Say hello to my little friend

After about six years of leading up to it, I finally got a snake. Yeah, I did. No, I did! Really.

Mom and I drove to the All-Ohio reptile Show in Columbus today, and I wandered around there for a while looking for carpet pythons. They were in much shorter supply than I’d expected. I only found three, all priced over $200. I asked if anyone knew of a vendor that had some. In this way, I bounced around to pretty much every vendor in the place, and saw some very cool snakes and other reptiles. There was a guy selling an alligator, and a guy selling a bunch of little turtles anywhere between one and two inches across (maybe less for a few of them). The snakes in the place ranged in size from a-few-inch hatchlings to some that were probably upwards of seven feet long. What I didn’t seem to find, though, was carpet pythons – other than the expensive ones. However, a lot of people knew someone or other who bred them, and one helpful woman said she’d look around and we’d trade some e-mails and I’d come back to a show in a month when her friend brought some. I started collecting e-mail addresses instead of looking to buy a snake. It annoyed me that we’d come 107 miles and were going to leave snakeless. But then, as I was talking to a dealer, he asked if I’d seen the baby carpet pythons (he pointed) over there. Indeed I hadn’t.

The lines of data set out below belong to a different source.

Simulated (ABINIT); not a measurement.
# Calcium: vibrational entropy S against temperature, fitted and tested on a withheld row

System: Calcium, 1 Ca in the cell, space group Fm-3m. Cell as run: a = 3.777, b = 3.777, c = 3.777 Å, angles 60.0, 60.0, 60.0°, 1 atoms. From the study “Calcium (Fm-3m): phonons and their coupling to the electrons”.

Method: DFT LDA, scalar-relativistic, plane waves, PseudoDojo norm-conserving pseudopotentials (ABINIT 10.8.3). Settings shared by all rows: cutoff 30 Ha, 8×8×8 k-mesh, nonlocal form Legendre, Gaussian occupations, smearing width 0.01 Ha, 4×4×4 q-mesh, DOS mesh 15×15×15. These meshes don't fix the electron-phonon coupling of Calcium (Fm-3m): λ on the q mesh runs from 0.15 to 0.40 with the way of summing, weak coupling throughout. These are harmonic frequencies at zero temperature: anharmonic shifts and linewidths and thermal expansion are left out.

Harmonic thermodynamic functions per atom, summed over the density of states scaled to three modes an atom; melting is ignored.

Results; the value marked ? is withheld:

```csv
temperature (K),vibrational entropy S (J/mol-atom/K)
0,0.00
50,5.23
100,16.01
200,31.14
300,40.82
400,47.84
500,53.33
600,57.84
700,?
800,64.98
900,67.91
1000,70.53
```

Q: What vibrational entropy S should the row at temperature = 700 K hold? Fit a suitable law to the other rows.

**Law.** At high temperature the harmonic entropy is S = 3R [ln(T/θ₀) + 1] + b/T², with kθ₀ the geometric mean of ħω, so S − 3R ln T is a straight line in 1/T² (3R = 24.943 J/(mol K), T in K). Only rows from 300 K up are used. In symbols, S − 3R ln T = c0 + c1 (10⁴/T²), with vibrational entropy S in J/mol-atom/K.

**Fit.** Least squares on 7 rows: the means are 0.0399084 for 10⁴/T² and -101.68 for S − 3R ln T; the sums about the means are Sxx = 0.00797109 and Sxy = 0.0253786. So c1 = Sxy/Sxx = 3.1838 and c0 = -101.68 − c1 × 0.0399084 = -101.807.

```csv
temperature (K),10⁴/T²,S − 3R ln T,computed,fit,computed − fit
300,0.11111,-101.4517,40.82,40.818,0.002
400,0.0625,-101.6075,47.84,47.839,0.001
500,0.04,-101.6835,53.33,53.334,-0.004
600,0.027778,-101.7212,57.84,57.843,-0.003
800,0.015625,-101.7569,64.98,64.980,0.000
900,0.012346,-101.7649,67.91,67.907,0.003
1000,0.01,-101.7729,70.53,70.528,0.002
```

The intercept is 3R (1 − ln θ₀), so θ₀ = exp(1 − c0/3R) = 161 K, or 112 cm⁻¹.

There were just three, all from the same clutch of eggs that had hatched just four days ago. The guy selling them let me hold them. He checked the sexes – all males. And, they were priced attractively at just $85. I realized I definitely ought to buy one of these. I also realized that my cage would be far too big for the snake at this stage of his life, and so I bought with him a 10-gallon terrarium. I paid, and traded handshakes and e-mail addresses with the guy who sold me him, and then we drove back home. (Incidentally, for all those of you who doubt whether I’ll get a license, I drove us there and back. And I only hit two other cars. I’m going to practice at stick-shift with Dad over the next few days, and I’ll take my licensing test a few days before leaving for Grinnell.)

I’ve now got the snake set up in the terrarium, in my room by the window. I haven’t named him yet; that’ll probably be a few days at least. He’ll eventually grow to somewhere between four and six feet. Here are some pictures.

As long as I’m uploading pictures, here’s a bunch more. By the way, I think you can click on all of these to see them bigger.

From when I first got to camp. I took a few pictures of what it looked like around there. This is one of them.

Shot of Boulder Lake, combined with a file photo of my newly-bought hat. I’d just found a feather for it.

A little guy.

Before kids got there, it sometimes got boring. A different guy named Chuck taught me how to get this far. The rest was too hard at the time, and he said he’d teach me later, but he never did.

Josh after a rough day of mosquitoes and sun.

Jag Lake, where we stayed on our training trip.

The guys from the training trip. Left to right: Alan, Bill, Scott, me, Jason, Josh, Ben, and Ryan.

Final day of training trips: a nearby group got “stealthed”, which is a different word for pranked. Since we were staying near the camp, some girls on Program Staff took a bunch of junk and left it at their camp, and they had to take it back. The girls took one of their canoes and replaced it with two kayaks, with shovels for paddles.

Bill’s trip, my first with kids. L-R: Bill, Charlie, Tyler, Ryan, Alex.

Alex’s trip. This is the Presque Isle Lake campsite, adorned by Oliver. Oliver has this story to tell: “I have this neighbor who’s so creepy. He has a pond in his yard, and sometimes he goes and catches tadpoles in it. And then he puts them on a circle and puts a nail through their head and spins them, and no matter where it lands, he says,” (Oliver uses a high, deranged voice here) “‘Tadpoles is the winner!’ One night I had a dream where he did that to me, and then he said, ‘Oliver is the winner!’” This didn’t define Oliver’s trip; it was just an interesting, macabre little story he told. Alex and I weren’t sure if he was making it up or not; he made some other stuff up.

Sunset on Presque Isle

Alex found a hollow rotting stump to make a chimney. Two amazed campers look on.

Fine trail cuisine.

On Alan’s trip, a doe crossed the river right in front of our canoes.

Sunset on Pallette Lake.

Tim’s trip. This kid’s name is Ben, but after he speared this crayfish with a stick, we strated calling him Grog instead. Respect.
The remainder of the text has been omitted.